Neural networks with dynamical coefficients and adjustable connections on the basis of integrated backpropagation

TL;DR

This paper introduces a novel neural network framework where neurons autonomously update their weights using internal backpropagation-based rules, enabling more integrated and potentially efficient learning processes.

Contribution

It presents a new neuron model incorporating internal backpropagation error estimates, allowing weight updates and error exchange without external training procedures.

Findings

Neurons can update weights internally using backpropagation error estimates.

The framework applies to recurrent networks, including LSTM and CNNs.

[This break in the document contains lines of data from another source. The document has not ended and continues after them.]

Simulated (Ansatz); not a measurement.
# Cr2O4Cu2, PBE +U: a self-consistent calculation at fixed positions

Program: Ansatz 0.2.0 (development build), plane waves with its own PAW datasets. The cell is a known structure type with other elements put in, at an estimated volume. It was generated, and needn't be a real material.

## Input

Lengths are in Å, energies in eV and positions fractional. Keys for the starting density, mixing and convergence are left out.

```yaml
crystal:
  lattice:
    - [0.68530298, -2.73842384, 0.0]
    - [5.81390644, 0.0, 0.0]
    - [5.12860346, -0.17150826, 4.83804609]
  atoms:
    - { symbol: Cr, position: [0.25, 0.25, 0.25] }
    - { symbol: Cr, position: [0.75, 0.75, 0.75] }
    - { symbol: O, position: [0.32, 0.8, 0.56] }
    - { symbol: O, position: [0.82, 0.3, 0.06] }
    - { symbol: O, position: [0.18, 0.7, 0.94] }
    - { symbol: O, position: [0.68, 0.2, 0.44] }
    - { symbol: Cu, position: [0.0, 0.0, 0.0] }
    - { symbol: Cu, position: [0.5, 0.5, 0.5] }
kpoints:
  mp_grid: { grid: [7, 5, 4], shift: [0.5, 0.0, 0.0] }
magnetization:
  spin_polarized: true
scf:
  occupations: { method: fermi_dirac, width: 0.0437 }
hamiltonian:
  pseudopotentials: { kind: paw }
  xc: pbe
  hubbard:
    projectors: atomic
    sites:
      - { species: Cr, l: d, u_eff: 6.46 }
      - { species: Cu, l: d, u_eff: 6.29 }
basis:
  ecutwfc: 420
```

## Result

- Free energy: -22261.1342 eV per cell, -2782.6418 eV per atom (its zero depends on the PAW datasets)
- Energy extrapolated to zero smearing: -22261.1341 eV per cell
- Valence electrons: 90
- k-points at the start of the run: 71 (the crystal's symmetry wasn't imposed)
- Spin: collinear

Alternative descriptions of standard neural networks within this formalism are provided.

Abstract

We consider artificial neurons which will update their weight coefficients with an internal rule based on backpropagation, rather than using it as an external training procedure. To achieve this we include the backpropagation error estimate as a separate entity in all the neuron models and perform its exchange along the synaptic connections. In addition to this we add some special type of neurons with reference inputs, which will serve as a base source of error estimates for the whole network. Finally, we introduce a training control signal for all the neurons, which can enable the correction of weights and the exchange of error estimates. For recurrent neural networks we also demonstrate how to integrate backpropagation through time into their formalism with the help of some stack memory for reference inputs and external data inputs of neurons. Also, for widely used neural networks, such as long short-term memory, radial basis function networks, multilayer perceptrons and convolutional neural networks, we demonstrate their alternative description within the framework of our new formalism.